If organic solvents are used, the total polymer content of the primer is preferably from 10-90 wt. %, in particular 15-50 wt. %, particularly preferably 20-40 wt. %, in each case based on the total weight of the primer. The total polymer content corresponds to the content of all the polymers used in the primer, in particular the copolymers according to the invention and the above-described additional polymers.
In another preferred embodiment, the primer is present in the form of an aqueous dispersion or emulsion. In this case, the polymer according to the invention or, if present, the additional polymers is (are) emulsified or dispersed in water. In this case, the total polymer content of the primer is preferably from 5-90 wt. %, 20-70 wt. %, particularly preferably 30-55 wt. %, in each case based on the total weight of the primer. It is advantageous for the aqueous dispersion/emulsion for the polymer component to consist substantially of only the polymer according to the invention and the optionally present above-mentioned additional polymer, only the polymer according to the invention. According to the invention, the term “substantially” is understood to mean if the polymer component consists of more than 95 wt. %, preferably more than 97 wt. %, most particularly preferably more than 99 wt. % of the polymer according to the invention and the optionally present above-mentioned additional polymer, only the polymer according to the invention.

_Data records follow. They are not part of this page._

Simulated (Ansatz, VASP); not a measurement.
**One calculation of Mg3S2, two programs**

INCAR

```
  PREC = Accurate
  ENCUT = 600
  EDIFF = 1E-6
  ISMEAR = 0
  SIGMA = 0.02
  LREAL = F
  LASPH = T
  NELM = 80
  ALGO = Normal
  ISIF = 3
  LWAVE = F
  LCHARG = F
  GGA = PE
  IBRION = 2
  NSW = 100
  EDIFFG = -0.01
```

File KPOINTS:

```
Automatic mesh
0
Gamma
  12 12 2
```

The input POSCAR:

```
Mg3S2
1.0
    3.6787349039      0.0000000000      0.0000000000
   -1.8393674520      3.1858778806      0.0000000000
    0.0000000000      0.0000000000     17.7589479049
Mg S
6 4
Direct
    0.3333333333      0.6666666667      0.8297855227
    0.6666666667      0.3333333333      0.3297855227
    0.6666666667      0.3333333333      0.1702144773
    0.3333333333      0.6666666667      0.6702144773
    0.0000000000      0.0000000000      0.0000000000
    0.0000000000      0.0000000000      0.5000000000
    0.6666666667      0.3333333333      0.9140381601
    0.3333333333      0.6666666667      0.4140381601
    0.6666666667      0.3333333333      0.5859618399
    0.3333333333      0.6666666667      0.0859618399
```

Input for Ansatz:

In another preferred embodiment, the primer is substantially free of solvents.
In addition to the copolymer according to the invention, the above-mentioned additional polymers and a solvent, the primer may contain additional components, for example fillers, (fluorescent) dyes and pigments, rheological aids, defoaming aids, wetting aids, stabilizers or plasticizers. However, apart from dyes and pigments, the primer is preferably substantially free of additional components, substantially free of any other components. According to the invention, the term “substantially free of” is understood to mean if the primer contains less than 5 wt. %, preferably less than 1 wt. %, most particularly preferably less than 0.1 wt. % of the respective substances, does not contain the respective substances.
In an advantageous development, a primer is used which is selected and adapted to the method such that the application to a heated and/or hot edge layer having a temperature that is lower than the decomposition temperature of the particular primer does not affect the inner chemical crosslinking of the primer.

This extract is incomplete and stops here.